All over the world, women have become increasingly tired, frustrated and frankly bored of the outdated narratives men prescribe us to, and recently a local YouTube Channel is sitting in the hot seat after one famous South African actress decided not only to voice her thoughts but bring legal action into the equation.
Binnelanders and Is’Phindiselo starlet, Nicole Bessick has taken the decision to sue two South African YouTubers for “inciting harm and violence against women,” as per her interview with Channel24. This comes after the makers of a recent video entitled ‘Smash, Marry Kill’ brought opinions about woman’s looks that they might have considered keeping to themselves, to the internet’s domain.
Perhaps the creators thought that the world wanted to hear their rankings on females based on their appearances alone, but they might have considered the times we’re living in, as well as the country, a little more carefully, as well as the woman they chose – for female-activists like Nicole were never going to keep quiet about content remarkably unnecessary and regressive.
“We live in a country that has one of the highest femicide rates globally and has quite literally been referred to as ‘the rape capital of the world’. Videos like these need to be called out for what they are: vulgar, distasteful, criminal”, Nicole expressed in response to her ‘feature’ on the video.
The entire clip is based on two men’s ranking of various South African women and takes on the admittedly outdated game ‘Smash, Marry, Kill’ as the content idea. The ‘game’ essentially asks players to choose who they would sleep with, marry or murder based on three options. While the game may have once been considered light-hearted in the times when women weren’t so vocal about being subjugated to the opinions of men, the times have changed.
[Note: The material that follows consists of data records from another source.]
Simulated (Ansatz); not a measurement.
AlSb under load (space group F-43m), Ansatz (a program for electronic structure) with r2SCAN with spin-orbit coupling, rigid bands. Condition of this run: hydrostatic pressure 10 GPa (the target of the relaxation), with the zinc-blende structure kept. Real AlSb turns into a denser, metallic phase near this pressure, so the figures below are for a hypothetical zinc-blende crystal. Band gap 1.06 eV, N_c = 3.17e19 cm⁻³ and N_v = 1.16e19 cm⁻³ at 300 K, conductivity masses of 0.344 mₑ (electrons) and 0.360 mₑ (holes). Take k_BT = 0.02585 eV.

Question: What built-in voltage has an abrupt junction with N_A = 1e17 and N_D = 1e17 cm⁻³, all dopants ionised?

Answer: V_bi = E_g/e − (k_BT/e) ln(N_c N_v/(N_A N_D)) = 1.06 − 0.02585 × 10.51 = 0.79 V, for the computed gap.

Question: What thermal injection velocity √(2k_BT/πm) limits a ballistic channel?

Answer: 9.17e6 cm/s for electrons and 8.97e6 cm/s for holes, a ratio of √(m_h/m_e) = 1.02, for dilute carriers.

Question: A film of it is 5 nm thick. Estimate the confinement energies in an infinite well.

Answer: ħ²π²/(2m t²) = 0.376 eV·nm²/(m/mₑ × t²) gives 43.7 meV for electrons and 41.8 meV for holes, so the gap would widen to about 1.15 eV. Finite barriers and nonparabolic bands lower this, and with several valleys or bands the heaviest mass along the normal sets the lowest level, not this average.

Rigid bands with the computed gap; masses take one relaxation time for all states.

The women they discuss are ‘ranked’ purely on looks alone. Factors like their ethnicity, ‘bums’ ‘lips’ and overall appearance are considered like an outdated pageant no one asked for.
“Yes she’s a bit hairy” and “I don’t like what she’s doing with her mouth” are some of the running commentaries you can expect to hear if you head over to the channel Lu-Wills Lounge.
Now, some people might think ‘what’s the big deal?’
As Nicole puts it “it baffles me that people choose to make content that is so sexist and that incites violence and harm against women n South Africa. A country that has one of the highest femicide and GBV rates in the world. For subscribers, for fame, for jokes.”
“As women, we are subject to so much abuse. To make matters worse, mental health in today’s day and age is at an all-time low. Suicide rates have never been higher. So there was actually no way I could let such a vulgar, distasteful video inciting harm and violence against women go unnoticed.”
Nicole is an activist in the fight against GBV and even has her own NGO, Fight For Good which is an anti-GBV initiative taking women from victim to warrior status.
What it boils down to is perpetuating inferiority culture, a weaving thread of rape culture. For those who think this is a harsh thought progression, here is a reminder of what rape culture means:
Rape culture pertains to society or environment whose prevailing social attitudes have the effect of normalising behaviours associated with sexual assault or rape. Some things we don’t realise are rape culture extends to how we view women, the ownership many think they have over women’s appearances and the language involved in discussing women.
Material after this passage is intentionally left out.